Keywords

1 Introduction

Cloud computing provides an on-demand and scalable delivery model for the users [1]. It has been used to solve the complicated computation and storage problems by more and more governments, research institutions and industries [2] due to provide resources as a service to the users. Effective virtual resource scheduling can improve the utilization of resources and meet the needs of users. The virtual resource scheduling problem is considered to be a combinatorial optimization problem, but also a NP complete problem [3].

The workload of each virtual machine (VM) is always changing, and some may exhibit cyclical changes. We usually tend to over allocate virtual resources in order to ensure the application to have a better performance during the peak [4], which will inevitably lead to low utilization of resources. To operate and manage resources more conveniently, effective monitor is often used [5]. But there will be a traffic surge for quite a time after application is deployed and then decline gradually based on the monitoring. For example, in the school’s teaching information system, a few students will visit this website in ordinary time, but a huge amount of traffic will be generated when students need to select the course. Then the application system needs to extend resources to deal with the requests traffic. We usually monitor the system and warn system managers to deal with the lack of resources. But there is often a delay to schedule resources by monitor and warning.

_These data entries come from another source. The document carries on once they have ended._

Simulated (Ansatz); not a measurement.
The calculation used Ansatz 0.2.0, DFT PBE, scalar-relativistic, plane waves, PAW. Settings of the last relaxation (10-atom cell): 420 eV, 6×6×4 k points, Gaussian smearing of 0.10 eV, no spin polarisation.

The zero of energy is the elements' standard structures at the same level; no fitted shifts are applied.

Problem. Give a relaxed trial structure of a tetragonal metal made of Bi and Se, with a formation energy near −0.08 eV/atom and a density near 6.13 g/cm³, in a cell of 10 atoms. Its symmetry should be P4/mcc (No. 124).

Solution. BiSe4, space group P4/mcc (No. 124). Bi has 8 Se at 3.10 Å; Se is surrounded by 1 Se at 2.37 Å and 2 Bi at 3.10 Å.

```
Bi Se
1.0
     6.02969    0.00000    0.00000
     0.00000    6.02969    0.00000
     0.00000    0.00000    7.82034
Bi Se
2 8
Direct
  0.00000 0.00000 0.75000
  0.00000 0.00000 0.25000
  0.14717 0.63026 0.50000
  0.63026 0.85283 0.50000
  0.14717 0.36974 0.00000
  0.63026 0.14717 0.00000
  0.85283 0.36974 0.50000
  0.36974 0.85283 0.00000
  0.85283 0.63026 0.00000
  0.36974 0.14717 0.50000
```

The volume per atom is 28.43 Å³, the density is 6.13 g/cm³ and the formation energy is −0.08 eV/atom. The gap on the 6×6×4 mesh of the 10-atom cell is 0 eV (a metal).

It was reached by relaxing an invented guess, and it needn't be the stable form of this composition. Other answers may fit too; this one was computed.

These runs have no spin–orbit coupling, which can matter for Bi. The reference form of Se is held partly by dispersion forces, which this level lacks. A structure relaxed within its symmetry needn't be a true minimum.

To deal with the above challenges and to improve the utilization of virtual resources and flexibility of scheduling, we propose a method to dynamically schedule the virtual resources based on the Autoregressive Integrated Moving Average Model (ARIMA) prediction model. Resources will be allocated in advance on the basis of the prediction data. Our paper addresses the following problems:

Find a prediction model to accurately predict the possible application workload of the next time interval.

Dynamic scheduling of virtual machine resources according to the change of workload and prediction data to ensure more efficient use of resources.

The rest of our paper is organized as follows. Section 2 is an overview of the current state of the academic research on the virtual resource scheduling. Section 3 describes the system architecture. Section 4 focuses on the prediction model we will use. Section 5 describes the virtual machine scheduling strategy and the corresponding experiment details are illustrated in Sect. 6. Section 7 presents conclusions and future work.

2 Related Works

Since cloud computing uses virtualized resources, scheduling and resource allocation are the important research topics [6]. It is a hot research topic that how to use effective scheduling strategies to reduce the cost of execution and improve the utilization of resources.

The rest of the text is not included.